Fritz Apking, ’52, made movie memories as a stunt double

“Thanks for the Memories” may be Bob Hope’s theme song, but it could just as well apply to Fritz Apking. A 1952 drama graduate, Apking retired after 30 years in Hollywood, most of it spent as a stunt double for such stars as Charlton Heston (“Planet of the Apes”), Rock Hudson (“Tobruk”), Vincent Price (“House of Wax”), George Kennedy (“The Blue Knight”), Chevy Chase (“National Lampoon’s Vacation”) and 20 years as stand-in and stunt double for Chuck Connors, star of the TV western series “The Rifleman.”

“I did a lot of horse things in the ’50s and ‘6os, when westerns were in vogue,” Apking recalls. “I was basically a fight man and did a lot of saddle falls.” He also did car chases and jumped over obstacles in automobiles. It was Apking, not Chevy Chase, behind the wheel for the wild freeway driving en route to the Wally World theme park in Vacation.

Apking remembers a leap across a 12-15-foot crevasse, wearing high cowboy boots, as his most hazardous stunt. Although he never experienced a serious injury, he brought some chronic “back problems” with him into retirement.

He also brought treasured memories. He has had lunch with President Kennedy at the White House. He “hung out” with Peter Fonda and Dennis Hopper in Peru where he was a stunt man for “The Last Movie.” He remembers with special fondness spending three months in Prague in 1968, making the World War II film “The Bridge at Remagen.” During that Prague Spring he met Premier Alexander Dubcek, who shared a beer with Apking and a group of students the stunt man had befriended.
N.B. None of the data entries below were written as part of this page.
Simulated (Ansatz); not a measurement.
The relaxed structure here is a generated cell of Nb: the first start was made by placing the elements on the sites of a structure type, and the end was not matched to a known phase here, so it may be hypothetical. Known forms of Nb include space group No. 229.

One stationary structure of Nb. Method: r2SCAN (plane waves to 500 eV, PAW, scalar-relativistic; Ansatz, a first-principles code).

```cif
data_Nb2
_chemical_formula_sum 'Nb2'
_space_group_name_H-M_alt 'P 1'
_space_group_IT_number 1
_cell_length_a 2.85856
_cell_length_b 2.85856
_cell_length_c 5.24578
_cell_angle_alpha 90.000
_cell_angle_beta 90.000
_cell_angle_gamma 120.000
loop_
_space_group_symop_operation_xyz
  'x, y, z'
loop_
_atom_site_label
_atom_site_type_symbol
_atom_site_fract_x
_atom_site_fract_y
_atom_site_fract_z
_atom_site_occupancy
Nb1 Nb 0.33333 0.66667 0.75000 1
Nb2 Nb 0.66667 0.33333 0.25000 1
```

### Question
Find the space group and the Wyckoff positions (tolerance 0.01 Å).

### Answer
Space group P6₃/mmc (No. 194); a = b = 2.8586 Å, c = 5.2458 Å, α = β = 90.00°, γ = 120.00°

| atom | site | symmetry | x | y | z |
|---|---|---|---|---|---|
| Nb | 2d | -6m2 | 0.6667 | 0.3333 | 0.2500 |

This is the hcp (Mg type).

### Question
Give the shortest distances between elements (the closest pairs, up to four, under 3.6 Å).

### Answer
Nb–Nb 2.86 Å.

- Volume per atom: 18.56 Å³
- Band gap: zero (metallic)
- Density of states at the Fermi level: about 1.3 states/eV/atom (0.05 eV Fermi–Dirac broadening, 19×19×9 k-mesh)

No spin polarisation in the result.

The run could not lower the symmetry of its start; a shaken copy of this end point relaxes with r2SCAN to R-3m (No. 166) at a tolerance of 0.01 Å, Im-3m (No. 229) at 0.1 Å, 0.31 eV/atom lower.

Apking, who played end on the 1949 and 1950 Husky football team and signed a contract with the San Francisco 49ers, worked under the name Fritz Ford or Frederick Ford He started his career as an actor in the 1955 film “Mister Roberts.” That was followed by guest spots on the Ann Southern and Loretta Young television shows. But the last-minute dialogue changes proved frustrating to Apking. He cheerfully acknowledges that, when it comes to dialogue, he’s not a “quick study.” “This is it for me,” he told Connors one day. “I’ll be your stunt man.” And a new career was born.

Now happily retired to a life of golf, reading and property management, Apking says, “It was the most fabulous job a guy could ever have …. I have enough stories to last me the rest of my life.”